Also, on a separate note, I think we should make distinctions between value's. It may be better to have both a defaultValue field and an assessedValue field. Otherwise, there are too many unknowns with regards to the origination of that data.

@anweiss fantastic, cool. Redundancy does have a sometimes-useful feature: it can provide for cross-checking. Conflicting claims ought to be readily discoverable, and as such may sometimes be "informative". In the context of a pipeline where tooling is available at both ends (which is to say, this stuff will not all always be hand-authored), redundancy troubles me less for this reason among others. But this is something to keep an eye on.

Could we flag value with a role or some such, so <value role="fallback"> ?

Just wanted to clarify, in my head I think as a component as a Service, Software, or Hardware. Also I think there should be a ComponentType concept, so you can group components by type for example, Hardware/Software/service, then under hardware, you could have networking, computer, etc.

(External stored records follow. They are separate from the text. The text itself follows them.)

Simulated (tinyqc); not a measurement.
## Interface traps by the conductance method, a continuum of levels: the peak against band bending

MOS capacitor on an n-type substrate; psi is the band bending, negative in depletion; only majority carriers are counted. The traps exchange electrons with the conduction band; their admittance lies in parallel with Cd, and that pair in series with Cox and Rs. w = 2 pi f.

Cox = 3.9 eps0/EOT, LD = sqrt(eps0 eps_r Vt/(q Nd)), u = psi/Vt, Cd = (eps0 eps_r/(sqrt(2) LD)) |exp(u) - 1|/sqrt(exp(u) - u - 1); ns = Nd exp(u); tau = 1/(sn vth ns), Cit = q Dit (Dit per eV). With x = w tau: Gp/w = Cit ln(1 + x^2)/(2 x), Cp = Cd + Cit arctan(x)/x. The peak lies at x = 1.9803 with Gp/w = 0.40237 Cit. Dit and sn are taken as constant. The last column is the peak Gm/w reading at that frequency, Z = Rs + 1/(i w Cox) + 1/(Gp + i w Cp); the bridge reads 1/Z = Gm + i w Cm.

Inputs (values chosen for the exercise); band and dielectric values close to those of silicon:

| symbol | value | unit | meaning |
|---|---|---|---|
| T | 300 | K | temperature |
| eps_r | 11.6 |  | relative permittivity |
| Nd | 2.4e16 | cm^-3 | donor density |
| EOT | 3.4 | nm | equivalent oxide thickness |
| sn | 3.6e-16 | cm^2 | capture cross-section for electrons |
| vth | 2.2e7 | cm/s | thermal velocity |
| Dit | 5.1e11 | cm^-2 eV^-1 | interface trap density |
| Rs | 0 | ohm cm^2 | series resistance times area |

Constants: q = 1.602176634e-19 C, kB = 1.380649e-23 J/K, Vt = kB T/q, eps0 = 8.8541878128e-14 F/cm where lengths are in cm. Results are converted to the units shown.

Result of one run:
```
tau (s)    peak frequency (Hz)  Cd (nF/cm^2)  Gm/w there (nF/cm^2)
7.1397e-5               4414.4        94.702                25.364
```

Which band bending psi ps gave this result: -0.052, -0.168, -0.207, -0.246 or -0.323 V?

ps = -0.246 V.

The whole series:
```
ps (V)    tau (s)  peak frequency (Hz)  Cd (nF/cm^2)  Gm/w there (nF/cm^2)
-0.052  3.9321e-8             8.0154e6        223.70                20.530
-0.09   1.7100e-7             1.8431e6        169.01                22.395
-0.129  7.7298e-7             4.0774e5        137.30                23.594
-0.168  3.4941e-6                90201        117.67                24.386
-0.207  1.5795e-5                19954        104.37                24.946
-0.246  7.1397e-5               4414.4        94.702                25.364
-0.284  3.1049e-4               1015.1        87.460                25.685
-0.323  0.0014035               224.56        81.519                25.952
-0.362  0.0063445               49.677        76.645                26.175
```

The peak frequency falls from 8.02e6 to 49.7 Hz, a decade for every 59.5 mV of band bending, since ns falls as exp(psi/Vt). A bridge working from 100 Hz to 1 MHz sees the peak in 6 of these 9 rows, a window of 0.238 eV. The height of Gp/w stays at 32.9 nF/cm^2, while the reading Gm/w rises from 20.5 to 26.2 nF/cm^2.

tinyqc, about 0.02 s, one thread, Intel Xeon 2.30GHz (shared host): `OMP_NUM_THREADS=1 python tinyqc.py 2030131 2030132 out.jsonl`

Also a Component can be a child of another component correct?

@wendellpiez good points. And yea, flagging with a role, of sorts, might work. I think this warrants further discussion.

@bsilberberg spot on! I think we're also looking to model non-technical elements as components as well (e.g. policies, process, procedure, etc), but haven't dug into this yet. CC @david-waltermire-nist. And the relationships key is what can be used to define component relationships, where the relationship type is simply derived from the TOSCA relationship types (see http://docs.oasis-open.org/tosca/TOSCA-Simple-Profile-YAML/v1.2/cs01/TOSCA-Simple-Profile-YAML-v1.2-cs01.pdf, Section 5.7). Today those values can be Root, DependsOn, HostedOn, ConnectsTo, AttachesTo and RoutesTo, but I would certainly think there's room for flexibility here.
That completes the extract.